Libyan rebels duck while others with vehicles retreat as they come under attack during an exchange of fire with pro Gadhafi forces along the frontline at the outskirts of Brega, Libya Monday, April 4, 2011.
ISTANBUL (AP) — A diplomatic push by Moammar Gadhafi's regime ran into trouble Monday as opponents at home and abroad rejected any solution to the Libyan conflict that would involve one of his sons taking power.
While a Gadhafi envoy lobbied diplomats in European capitals, Italy became the third nation to declare that the rebels' interim council in Libya is the only legitimate voice for the people of the North African nation.
The diplomatic whirlwind — which came after more than two weeks of punishing international airstrikes against Gadhafi's forces — could signal a softening of his regime's hardline stance against any compromise that would end the fighting and steer Libya toward a political resolution.

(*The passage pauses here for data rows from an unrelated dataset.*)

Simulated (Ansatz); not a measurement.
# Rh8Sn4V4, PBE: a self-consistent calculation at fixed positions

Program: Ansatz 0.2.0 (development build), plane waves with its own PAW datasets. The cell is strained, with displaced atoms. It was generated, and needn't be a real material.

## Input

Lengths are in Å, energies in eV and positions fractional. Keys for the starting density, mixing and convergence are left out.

Yet any long-term settlement poses tough questions about the fate of Gadhafi's family and the new leader of a post-Gadhafi nation.
Some of Gadhafi's adversaries quickly rejected the idea that any of his powerful sons, some of who command militias accused of attacks on civilians, might play a transitional leadership role that would undoubtedly protect the family's vast economic interests.
Gadhafi, who took power in a 1969 coup, has a legacy of brutality and involvement in terrorism but was able to prolong his rule and even emerge from pariah status over the past decade with the help of Libya's immense oil wealth.
Potential rivals to the eccentric leader were sidelined during four decades of harsh rule based on personal and tribal loyalties that undermined the army and other national institutions.
In Rome, Foreign Minister Franco Frattini welcomed Ali al-Essawi, the foreign envoy of the Libyan National Transitional Council, which was hastily set up in the eastern, rebel-held city of Benghazi as the uprising against Gadhafi began in February.
"We have decided to recognize the council as the only political, legitimate interlocutor to represent Libya," Frattini told reporters. He said he will send an envoy to Benghazi, Libya's second-largest city, in the coming days.
Frattini also insisted that Gadhafi and his family must go.
"Any solution for the future of Libya has a precondition: that Gadhafi's regime leaves ... that Gadhafi himself and the family leave the country," Frattini said.
Italy is the third country, after France and Qatar, to give diplomatic recognition to the rebel council, despite international concerns about the unity, origin and ultimate intentions of the opposition.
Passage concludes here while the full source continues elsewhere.